Interview with Erin Summers, Oculus
Earlier this month, I interviewed Erin Summers for F equals. Erin is a Software Engineer at Oculus / Facebook and co-founder of wogrammer - a platform highlighting female engineers and their stories. Erin studied Electrical and Computer Engineering before getting her PhD in Electrical Engineering and Computer Science from Berkeley. Since graduating, Erin has worked at NASA, and then Facebook and Oculus.
Newnham: Can you tell us about your background – growing up, how would your friends and family have described you?
Summers: I was a very curious kid. I loved math and science. I remember learning about fractions and being very satisfied with canceling numerators and denominators. My parents said I always asked a lot of questions about how things worked.
Newnham: And when did you first get interested in tech and engineering?

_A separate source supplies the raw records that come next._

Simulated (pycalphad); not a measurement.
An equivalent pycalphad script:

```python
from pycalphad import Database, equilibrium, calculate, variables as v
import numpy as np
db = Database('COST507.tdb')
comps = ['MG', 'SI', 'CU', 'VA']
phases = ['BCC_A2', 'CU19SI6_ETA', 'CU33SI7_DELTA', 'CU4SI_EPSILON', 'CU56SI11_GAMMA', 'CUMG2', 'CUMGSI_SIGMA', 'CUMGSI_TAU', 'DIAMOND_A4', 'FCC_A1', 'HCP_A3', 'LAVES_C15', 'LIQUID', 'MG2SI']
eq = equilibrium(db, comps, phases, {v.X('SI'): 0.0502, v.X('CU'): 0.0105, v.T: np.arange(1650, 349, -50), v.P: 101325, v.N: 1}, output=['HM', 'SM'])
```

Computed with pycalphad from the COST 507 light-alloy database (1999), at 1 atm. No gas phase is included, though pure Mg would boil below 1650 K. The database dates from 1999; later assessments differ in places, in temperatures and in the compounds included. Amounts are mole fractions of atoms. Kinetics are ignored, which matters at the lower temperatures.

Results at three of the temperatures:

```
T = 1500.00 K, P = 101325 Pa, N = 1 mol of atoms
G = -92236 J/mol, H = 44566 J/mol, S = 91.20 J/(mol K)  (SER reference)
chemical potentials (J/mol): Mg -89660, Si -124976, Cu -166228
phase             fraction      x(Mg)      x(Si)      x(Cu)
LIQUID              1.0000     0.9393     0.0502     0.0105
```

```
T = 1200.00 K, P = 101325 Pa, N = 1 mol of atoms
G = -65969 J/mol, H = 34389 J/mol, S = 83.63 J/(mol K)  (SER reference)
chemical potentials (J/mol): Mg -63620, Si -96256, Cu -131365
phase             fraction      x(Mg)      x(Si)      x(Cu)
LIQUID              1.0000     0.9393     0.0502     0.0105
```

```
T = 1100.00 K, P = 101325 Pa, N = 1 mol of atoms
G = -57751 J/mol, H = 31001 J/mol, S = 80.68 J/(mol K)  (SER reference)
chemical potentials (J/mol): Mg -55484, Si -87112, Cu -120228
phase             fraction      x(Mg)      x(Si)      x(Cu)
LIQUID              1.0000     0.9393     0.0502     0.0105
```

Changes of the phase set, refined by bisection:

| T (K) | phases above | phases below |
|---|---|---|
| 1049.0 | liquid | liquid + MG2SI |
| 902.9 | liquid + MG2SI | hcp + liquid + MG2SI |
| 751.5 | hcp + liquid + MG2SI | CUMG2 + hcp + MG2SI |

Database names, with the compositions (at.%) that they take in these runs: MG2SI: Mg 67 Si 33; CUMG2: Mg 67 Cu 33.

Summers: My senior year of high school I wanted to learn how to make a robot. This was in the late 90s and these self-contained kits for kids didn't exist. I scoured a Jameco catalog for motors, photoresistors, circuit boards and other parts. I “borrowed” wheels from the kid who lived next door that I babysat. My dad and I worked on this together, first on a breadboard and then soldered all the pieces on to a circuit board. It was so rewarding to watch my robot come to life!
It was a hardware driven line following robot. All the little kids in the neighborhood that I babysat came over to see. This motivated me to go study Electrical & Computer Engineering at North Carolina State University.
Newnham: Can you give us a roundup of your career and how you have found working in the tech industry for companies such as NASA? What have been some of the highs and lows?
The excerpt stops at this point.